Art Histories Seminar
Mo 08 Mai 2017 | 15:00–17:00

Congolese Representations of the Female in Motion

Lesley Nicole Braun (University of Montreal / Art Histories Fellow 2016/17)

Forum Transregionale Studien, Wallotstr. 14, 14193 Berlin

Painting by Abdal 22, 1966. HO.0.1.3951, collection RMCA Tervuren. Photo: RMCA Tervuren.
Painting by Abdal 22, 1966. HO.0.1.3951, collection RMCA Tervuren. Photo: RMCA Tervuren.

The capital city of Kinshasa is often portrayed by Congolese people as a seductive, duplicitous woman, luring people in with promises of riches. The icon most closely linked to some of the perils associated with modern city life is that of the Mami Wata. Mami Wata—a mystical siren common to many African contexts, and an amalgam of diverse cultural influences—is an integral part of Kinshasa’s social imaginary. Since the 1940s, depictions of Mami Wata have multiplied, circulating in popular paintings, songs, and dance. Most recently, her image swims through the channels of the internet.
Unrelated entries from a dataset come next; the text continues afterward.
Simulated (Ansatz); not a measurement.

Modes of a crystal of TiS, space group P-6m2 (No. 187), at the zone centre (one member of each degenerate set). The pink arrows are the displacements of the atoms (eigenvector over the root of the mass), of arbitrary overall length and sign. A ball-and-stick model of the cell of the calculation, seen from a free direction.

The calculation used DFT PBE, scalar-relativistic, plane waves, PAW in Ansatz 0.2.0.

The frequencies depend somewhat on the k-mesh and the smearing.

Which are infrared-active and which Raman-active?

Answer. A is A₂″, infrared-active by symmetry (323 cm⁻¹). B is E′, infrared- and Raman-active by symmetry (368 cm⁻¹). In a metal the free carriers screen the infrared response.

Mami Wata communicates both the dubious nature of material accumulation as well as the dangers of women’s seductive powers which can lure men and women into unbridled consumption.The vicissitudes of economic life in the city require a particular kind of quotidian choreography, one which is characterized by improvisation and visibility. This paper explores some aesthetic representations of women’s visibility and the anxieties surrounding it. Specifically, we will consider the ways in which popular concert dancers are seen as an embodiment of the ambiguous forces associated with Mami Wata.
 

Lesley Braun is an anthropologist with a doctorate from the University of Montreal. Based on eighteen months of fieldwork in Kinshasa, her book manuscript explores the world of Congolese popular dance, and the ways in which dancers challenge the status and roles of women in Congo. The concert dancer is perhaps the most visible figure in the Congolese public sphere, and her visibility circulating in popular culture and new media technology upsets norms espoused by intersecting traditional, colonial, and Pentecostal discourse. Braun is recipient of the Joseph-Armand Bombardier Doctoral Award granted by the Canadian Social Sciences and Humanities Research Council. Her research has been funded by the Fonds de Rechereche Société et Culture du Québec, and the Wenner-Gren Foundation.